The road to very fast JSON parsing in Swift

I’ve written quite a few libraries the past few years. But no library was as educative and interesting as BSON. BSON is a format made by MongoDB that is like JSON, but binary. It can be read and written very efficiently.

Our BSON implementation takes the original buffer that we receive and can fetch anything you want with a high performance using just the original buffer. So if you receive this data from the socket, often, you don’t need to copy the buffer. When I was giving myself a stab at JSON, the results were drastically different.

BSON is a clever format

The format of a Document is roughly like this, but in binary: [(BSONType, KeyString, BSONValue)] . Any type that is empty has an empty (no) value. Any type that has a constant length (Int, boolean) can be parsed and mutated inline without any trouble. If you have a type that has a variable length, like an array, (sub-)Document, String or Binary blob, things change slightly.

These values have a 32-bits integer in front of the data so that if you decide you don’t need this key, you can skip beyond it without having to read the actual value. This way, if you have a User with 5 keys and only need key 4, barely any effort is spent on the keys before 4 and none is spent on key 5.

In our library we keep a small cache of all types and the offset we found them at. So that if we decide we need key 3, we don’t need to even search the keys before that anymore. This cache is a small optimization, but really pays off in larger data sets.

JSON is a slow format

While it’s extremely easy to parse for humans, the opposite is true for computers. If you receive an object with nested objects, the computer needs to parse all of the contents before it knows where the current object ends. Storing JSON in-memory in just the original format is a terrible idea for performance.
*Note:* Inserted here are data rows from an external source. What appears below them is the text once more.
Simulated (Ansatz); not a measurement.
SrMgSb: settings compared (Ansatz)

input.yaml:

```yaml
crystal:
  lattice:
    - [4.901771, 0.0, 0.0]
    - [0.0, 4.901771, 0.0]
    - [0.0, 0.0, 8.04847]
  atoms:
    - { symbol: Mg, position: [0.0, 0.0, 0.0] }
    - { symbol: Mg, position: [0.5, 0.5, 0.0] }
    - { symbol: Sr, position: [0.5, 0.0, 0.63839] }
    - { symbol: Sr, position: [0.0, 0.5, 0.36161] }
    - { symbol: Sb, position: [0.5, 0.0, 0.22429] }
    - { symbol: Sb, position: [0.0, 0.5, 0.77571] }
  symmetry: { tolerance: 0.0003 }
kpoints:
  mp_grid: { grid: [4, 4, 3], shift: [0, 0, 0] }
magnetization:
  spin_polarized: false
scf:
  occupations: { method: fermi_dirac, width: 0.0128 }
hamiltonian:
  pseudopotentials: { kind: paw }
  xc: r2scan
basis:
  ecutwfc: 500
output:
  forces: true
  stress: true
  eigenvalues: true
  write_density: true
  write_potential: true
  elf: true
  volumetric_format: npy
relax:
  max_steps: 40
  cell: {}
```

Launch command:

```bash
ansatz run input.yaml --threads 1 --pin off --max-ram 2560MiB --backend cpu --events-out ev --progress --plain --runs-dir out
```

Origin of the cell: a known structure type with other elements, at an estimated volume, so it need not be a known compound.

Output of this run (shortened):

So I started thinking about BSON and came to the conclusion that here, too, we can choose to not copy the entire String but keep a cache to the original buffer. This way if you don’t need all keys and values from your JSON, barely any effort is spent on reading those unused values. So I started tinkering with the idea of building a cache, almost identical to BSON, but with a few small changes.

• Booleans are stored as separate types (boolTrue and boolFalse). There is no need to parse a boolean’s text if it was already scanned in the index.
• Strings can not contain escaping characters. These escaping checks/conversions don’t have to be executed if the String wasn’t escaped. We need to check this to see if an escaping character escapes an end-of-string quote " anyways.
• Numbers store their type as integer or floating type depending on the characters in the literal. This can lighten the parsing.
• Strings and numbers can be parsed lazily, and we don’t need to copy them. This saves memory usage primarily.

So after implementing this I was happy to see that with the cache, it outperformed Foundation with the same JSON data. But I was greedy for more.

A better cache than BSON

When I looked at the profiler, I noticed almost all performance was going to reading and writing the cache. I thought this made sense, but a lot of memory operations shouldn’t need to be this heavy. That’s when I remembered how I structured my cache.

The cache would create a separate list of keys and values for arrays and objects. This means that a new memory allocation is done for every object and array. This needs to be loaded into your CPU every time you traverse the struct in Codable. So the solution is to reduce the amount of memory usage, but how?

What I came up with is a single pointer for the cache. If I store all data within a single buffer, like the BSON format itself, it can be traversed easily. And unused data will be mostly harmless.

With a bit of work at 3AM the cache was complete. The results were amazing. The tests took 25ms in the build with the initial cache, and with the new cache only 17ms.

Disadvantages

So far there’s only one downside. The cache itself uses 70% of the memory that the original JSON data used just by storing the offsets and lengths. For the next update I’ll look into making the offsets and lengths more compact, although it would reduce the size of JSON data that can be parsed.